[ba-ohs-talk] BA archive index
Peter, (01)
Glad to see progress on important work reported in your letter on
020429. (02)
Rod (03)
********** (04)
Peter Jones wrote:
>
> FWIW,
>
> I've just passed my first working prototype indexer over the
> November 2001 ba-ohs-talk archive.
> It built a 1.3 MB XML file from those 33 mails alone.
> And that's with my shrinking the amount of text in there a
> fair bit. Although I could squeeze it a little more perhaps.
>
> The results are in a (240KB) zip file at
> http://www.concept67.fsnet.co.uk/xml/index.htm
>
> Apart from the preponderous presence of Eugene's sig,
> which seems to have survived all my attempts to purge it
> thus far, and the odd piece of message header data, the results are
> pretty clean (I hope you'll agree).
>
> Mysteries to ponder:
> Somehow my little perl script managed to index Eugene's sig under
> 'coma'. :-) Maybe my code is smarter than I thought.
>
> Cheers,
> --
> Peter
>
> ----- Original Message -----
> From: "Peter Jones" <ppj@concept67.fsnet.co.uk>
> To: <ba-ohs-talk@bootstrap.org>
> Sent: Sunday, April 28, 2002 1:12 PM
> Subject: BA Archive Index WAS: Re: Great? idea for improving this list
> (was Re: [ba-ohs-talk] Freezope learning environments)
>
> > Hi,
> >
> > Determining sequences of non-noise words might be a bit beyond me as
> > yet.
> > But it also might not be necessary in this application (see below).
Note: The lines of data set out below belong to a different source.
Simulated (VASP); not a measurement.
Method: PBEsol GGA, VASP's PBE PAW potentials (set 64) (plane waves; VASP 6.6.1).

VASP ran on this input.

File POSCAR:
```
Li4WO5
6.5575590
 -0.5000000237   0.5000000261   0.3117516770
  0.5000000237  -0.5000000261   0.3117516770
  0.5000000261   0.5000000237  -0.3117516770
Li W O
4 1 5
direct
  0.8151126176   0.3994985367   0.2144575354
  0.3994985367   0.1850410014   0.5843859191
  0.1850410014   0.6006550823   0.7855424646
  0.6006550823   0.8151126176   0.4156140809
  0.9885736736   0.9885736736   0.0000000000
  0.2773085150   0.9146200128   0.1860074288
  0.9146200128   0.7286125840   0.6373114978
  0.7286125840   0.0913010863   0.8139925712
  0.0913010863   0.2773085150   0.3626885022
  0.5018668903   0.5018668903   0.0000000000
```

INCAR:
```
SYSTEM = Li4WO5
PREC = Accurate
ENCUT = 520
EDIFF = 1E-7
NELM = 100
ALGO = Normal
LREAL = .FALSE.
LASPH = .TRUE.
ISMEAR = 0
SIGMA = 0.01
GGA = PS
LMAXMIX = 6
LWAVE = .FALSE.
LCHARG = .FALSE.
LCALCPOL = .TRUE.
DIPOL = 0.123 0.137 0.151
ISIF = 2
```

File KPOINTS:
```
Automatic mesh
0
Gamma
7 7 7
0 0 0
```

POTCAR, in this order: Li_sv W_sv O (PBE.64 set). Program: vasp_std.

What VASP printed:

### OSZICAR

> > It depends where things go and how far.
> >
> > So far my prototype produces bulky data sets like this from the test
> > data (a very small sample):
> > <?xml version="1.0"?>
> > <index>
> > <word_data>
> > <word>Bringing</word>
> > <urloc>http://this.that.other/#nid03</urloc>
> > <para>Bringing Paths back in...
> > [snipped a load of data]
> > </para>
> > </word_data>
> > <word_data>
> > <word>Cheers</word>
> > <urloc>http://this.that.other/#nid05</urloc>
> > <para>Cheers,
> > Peter </para>
> > </word_data>
> > <word_data>
> > <word>Cursor</word>
> > <urloc>http://this.that.other/#nid02</urloc>
> > <para>I had to read it about 10 times, but I think I'm getting
> > there.
> > [snipped a load of data]
> > create a new Cursor if the permissions match. </para>
> > <urloc>http://this.that.other/#nid02</urloc>
> > <para>I had to read it about 10 times, but I think I'm getting
> > there.
> > [snipped a load of data]
> > Then the Cursor object walks the Node graph and only 'picks up' a node
> > to
> > create a new Cursor if the permissions match. </para>
> > </word_data>
> > ...[snipped lots more data]
> > </index>
> >
> > I will try to implement a ring buffer to cut the amount of paragraph
> > data
> > per word down to a couple of lines.
> > (Transclusion into the web page would improve matters, but I'll think
> > about that later.)
> >
> > The idea is that you look up a word on the webpage/graph/whatever,
> > and listed below the word is a set of links and a snippet of text as
> a
> > hint,
> > so that the user can determine the
> > context (and hence the correct meaning, I hope) of the word, for each
> > link.
> > Clicking on the link takes you to the appropriate mail in BA archive,
> > and from
> > there you can track threads.
> > It might be good to have an outline of the thread next to the URL for
> > the index
> > entry though(?).
> >
> > There's also a lot of cruft relating to the message data inserted by
> the
> > reply-to mechanism
> > that I need to exclude.
> > It also might be an idea to exclude folks' names.
> >
> > --
> > Peter
> >
> >
> > ----- Original Message -----
> > From: "Garold (Gary) L. Johnson" <dynalt@dynalt.com>
> > To: <ba-ohs-talk@bootstrap.org>
> > Sent: Saturday, April 27, 2002 11:42 PM
> > Subject: RE: Great? idea for improving this list (was Re:
> [ba-ohs-talk]
> > Freezope learning environments)
> >
> >
> > > FWIW,
> > >
> > > By taking sequences of non-noise words to some number, you begin to
> > build a
> > > phrase dictionary as well as a word dictionary, and that can prove
> > more
> > > useful.
> > >
> > > Give this phrase list and the tools to establish relationships
> within
> > the
> > > list, it is possible to develop a faceted thesaurus, which is not
> too
> > far
> > > distant from a topic map.
> > > One of Neil Larson's DOS programs does this and he used it to
> organize
> > huge
> > > hypertext systems.
> > >
> > > Single words are a start, but this extension should be easy to add
> > (more so
> > > that the initial work).
> > >
> > > Thanks,
> > >
> > > Garold (Gary) L. Johnson
> > >
> >
> >
> > (05)